Posted on | June 25, 2011 | 9 Comments
Spanning almost forty-five years (1921-1965), Sula revolves around two best friends: Sula and Nel, and how their friendship evolves and implodes over the years.
Growing up in a poverty-stricken black town in Ohio called Bottom, Sula is accustomed to men coming and going, as they please. Her mother and grandmother are fiercely independent women, and after her father died, her mother (Hannah) is keen for companionship, and doesn’t really care if the man is married or not. Still, Hannah is well-liked, despite sleeping with half the married men in the town… That stands testimony to the richness of the characters – that Morrison can make someone quite despicable come across as a lovely person.
Sula is a complex character though. Straight after Nel’s wedding, she leaves Bottom, and goes off to college and to enjoy the city life. She returns some ten years later, and carries on where her mother left off – sleeping with the men in the village and living a purely hedonist life.
The town-folk treat her as a pariah – the yardstick against which they measure good and evil. The truly godawful people in the town turn over a new leaf, and Sula continues to do as she pleases.
“When you gone to get married? You need to have some babies. It’ll settle you.’
‘I don’t want to make somebody else. I want to make myself.”

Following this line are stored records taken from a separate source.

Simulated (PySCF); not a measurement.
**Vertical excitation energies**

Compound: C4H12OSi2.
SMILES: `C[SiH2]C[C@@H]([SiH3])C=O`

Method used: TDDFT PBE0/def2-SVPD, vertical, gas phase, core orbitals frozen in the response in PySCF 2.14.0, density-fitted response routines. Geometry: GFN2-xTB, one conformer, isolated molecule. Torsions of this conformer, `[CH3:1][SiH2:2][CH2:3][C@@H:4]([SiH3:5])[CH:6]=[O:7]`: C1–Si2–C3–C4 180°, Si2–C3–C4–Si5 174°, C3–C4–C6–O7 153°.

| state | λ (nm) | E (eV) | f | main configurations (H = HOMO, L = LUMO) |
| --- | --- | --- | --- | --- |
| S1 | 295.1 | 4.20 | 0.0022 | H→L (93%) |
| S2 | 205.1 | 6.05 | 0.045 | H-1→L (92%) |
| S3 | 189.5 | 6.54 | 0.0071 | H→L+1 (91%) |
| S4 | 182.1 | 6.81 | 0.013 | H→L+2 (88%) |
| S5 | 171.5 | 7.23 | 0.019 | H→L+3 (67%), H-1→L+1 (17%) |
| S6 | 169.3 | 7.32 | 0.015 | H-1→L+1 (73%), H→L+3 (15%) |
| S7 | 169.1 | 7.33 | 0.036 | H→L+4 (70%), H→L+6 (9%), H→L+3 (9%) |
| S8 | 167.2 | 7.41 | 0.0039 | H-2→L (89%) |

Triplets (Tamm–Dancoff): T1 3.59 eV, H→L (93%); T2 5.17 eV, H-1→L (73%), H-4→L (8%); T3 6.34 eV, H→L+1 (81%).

The glimpses into the lives of the villagers, through the years is not pleasant. Accidentally killing people, murders, a mother setting her own son on fire, and a daughter watching her mother burn with indifference, infidelity, broken promises and Suicide Day – this book really doesn’t make for comfortable reading, but then again, that’s not what Morrison’s aim was, with this book.
Instead, it’s a glimpse into the trials and tribulations of the African-American society in America in the early 1900s, where they are left to themselves and their own superstitions, trying to figure out where they belong. It’s a world where racism is rampant, and even the proudest African-American is subservient to the white people, when they are forced to interact.
The richness of the characters, and the depth of the story, despite it being a short book (174 pages) is incredible and it does show why Morrison is considered to be one of the most talented authors out there. While my first experience with Morrison wasn’t exactly amazing (I hated it), with time, I am slowly beginning to love her writing as much as some of the other bloggers out there, and I reckon with time, I will read her entire backlist. Love is next for me. And for you? Which is your favourite book by the Nobel Laureate?